Lecture 4, Practical Lexical Analysis

Part of the notes for CS:4980:1
by Douglas W. Jones
THE UNIVERSITY OF IOWA Department of Computer Science

Top Level Issues

Compilers are large programs, so we need to think in the large when writing them. Separating the code for the lexical analyzer from the code for the rest of the compiler seems essential, both from the point of view of controlling the complexity of the project, and from the point of view of creating testable interfaces.

For a compiler written in C or C++, the natural way to do this is to code the lexical analyzer in a file named, for example lexical.c or lexical.cpp, with the interface given in a separate file named lexical.h. The convention of using .h extensions on interface specifications is common to both C and C++. The letter h stands for header, because C function headers are a major part of C interface specifications.

On Unix and Linux systems, file name extensions used are somewhat arbitrary, set as a matter of convention and not necessity. The C and C++ compilers do use default extensions, but it is fairly easy to override these. The worlds of Windows and web applications tend to use extensions more rigidly. Using standard extensions is helpful, though, and the convention that families of related files share the same name with different extensions is very helpful.

Once a program consists of multiple components connected by interface definitions, it becomes essential to document the relationships between the pieces. In the C/C++ world, the most valuable tool for this purpose is the makefile. Read about makefiles on Wikipedia, or take a look at the suggestions for makfile format and use shown here:


This suggests that we will begin our project with the following files:

Of course, our long term goal is a compiler, so we should also have a main program for the entire compiler, probably:

But, at least initially, we will not write the compiler's main program. Instead, we will write a test framework for testing the lexical analyzer. This approach is common when a project is too large to begin with any kind of approximation of the real main program.

As a general principle, whenever a large project is divided into components, test frameworks for those components are extremely useful. when a large project has a main program that is fairly obvious, test frameworks for components are useful. When the components are developed before their users, test frameworks become essential.

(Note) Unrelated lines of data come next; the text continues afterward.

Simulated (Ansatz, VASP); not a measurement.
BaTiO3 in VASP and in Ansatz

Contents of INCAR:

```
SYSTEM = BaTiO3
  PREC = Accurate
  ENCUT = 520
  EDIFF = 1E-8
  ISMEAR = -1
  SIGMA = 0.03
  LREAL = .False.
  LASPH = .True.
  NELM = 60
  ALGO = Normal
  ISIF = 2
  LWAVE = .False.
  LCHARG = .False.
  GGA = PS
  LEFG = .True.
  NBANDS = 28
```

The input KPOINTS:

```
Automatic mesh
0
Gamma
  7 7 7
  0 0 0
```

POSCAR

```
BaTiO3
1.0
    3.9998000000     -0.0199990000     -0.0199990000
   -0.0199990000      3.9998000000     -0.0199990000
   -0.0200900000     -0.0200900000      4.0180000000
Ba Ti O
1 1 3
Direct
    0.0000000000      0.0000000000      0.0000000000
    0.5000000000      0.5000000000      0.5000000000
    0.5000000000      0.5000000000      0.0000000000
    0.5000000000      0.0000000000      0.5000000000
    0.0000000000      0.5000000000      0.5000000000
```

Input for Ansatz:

The makefile should look something like this, including the parts that refer to the not-as-yet developed main program and the parts that refer to our initial plan for the lexical analyzer:

|# Makefile
|# File dependencies for the Kestrel compiler                   #
|# Author:  Author's Names                                      #
|# Instructions:                                                #
|#          make         -- will build compiler someday         #
|#          make testlex -- build lexical analysis test program #
|#          make clean   -- delete everything unnecessary       #
|# configuration options
|# compiler to use, may give global compiler options here
|# primary make target:  the Kestrel compiler
|kestrel: main.o lexical.o
|        $(COMPILER) -o kestrel main.o lexical.o
|main.o: main.c lexical.h
|        $(COMPILER) -c main.c
|lexical.o: lexical.c lexical.h
|        $(COMPILER) -c lexical.c
|# secondary make target:  testlex for testing lexical.o
|testlex: testlex.o lexical.o
|        $(COMPILER) -o testlex testlex.o lexical.o
|testlex.o: testlex.c lexical.h
|        $(COMPILER) -c testlex.c
|# secondary make target:  clean for cleaning up the project
|        rm *.o
|        rm testlex
|        rm kestrel

It should be fairly obvious that the first item in the above Makefile is a comment, as is every other line that starts with a pound sign. Makefile syntax is noticably awkward! Indenting must be done by tabs, for example, and named variables are defined with equals signs but referenced with an awkward $(NAME) construct. The brilliant thing about makefiles -- and the reason that this awkward tool remains in widespread use -- is that it allows arbitrary relationships between files to be defined. To make the file testlex.o for example, this makefile says: "first find testlex.c and lexical.h and then issue a shell command firing up the appropriate compiler to process testlex.c with the -c compiler option. This option causes the compiler to produce testlex.o instead of continuing the compilation process to produce an executable program.

The above makefile includes a commitment to eventually write a compiler -- the main program, but initially, we will use it to build a test program, testlex. Provisions for this test program should be preserved essentially forever, since any time there is a change to the lexical analyzer, it is a good idea to test it in isolation before trying to build the whole compiler that rests on it.

In fact, it is even a good idea to think about designing the test program before designing the lexical analyzer! How do you test a lexical analyzer? An obvious idea is to throw a small kestrel program at it and print out the sequence of lexemes. This implies that the lexical analyzer must be prepared both to read from a source file and to output the values of lexemes, or provide tools permitting this. Here, the need for a test program actually allows us to discover some of the functionality of our lexical analyzer.

Of course, that functionality is also going to be needed by the compiler. A compiler does not print out every lexeme it encounters, but when an error is encountered, the compiler typically needs to print out something about the location of the error as part of an error message. One way to do this is to print out some of the lexemes in the vicinity, as well as things like the current line number.

We have also included a bit of boilerplate above, support for the command make clean. In a large project, there are huge numbers of intermediate files produced by preprocessors and compilers. These clutter the directory for the project, making archives and backups difficult to maintain. The purpose of make clean is to delete all of the automatically generated files, including the object files, so that the project directory is reduced to just the original human-created code. That is all you need to burn to CD for an off-line backup, and that is all you need to zip up as an e-mail attachment when you share the code with a distant friend.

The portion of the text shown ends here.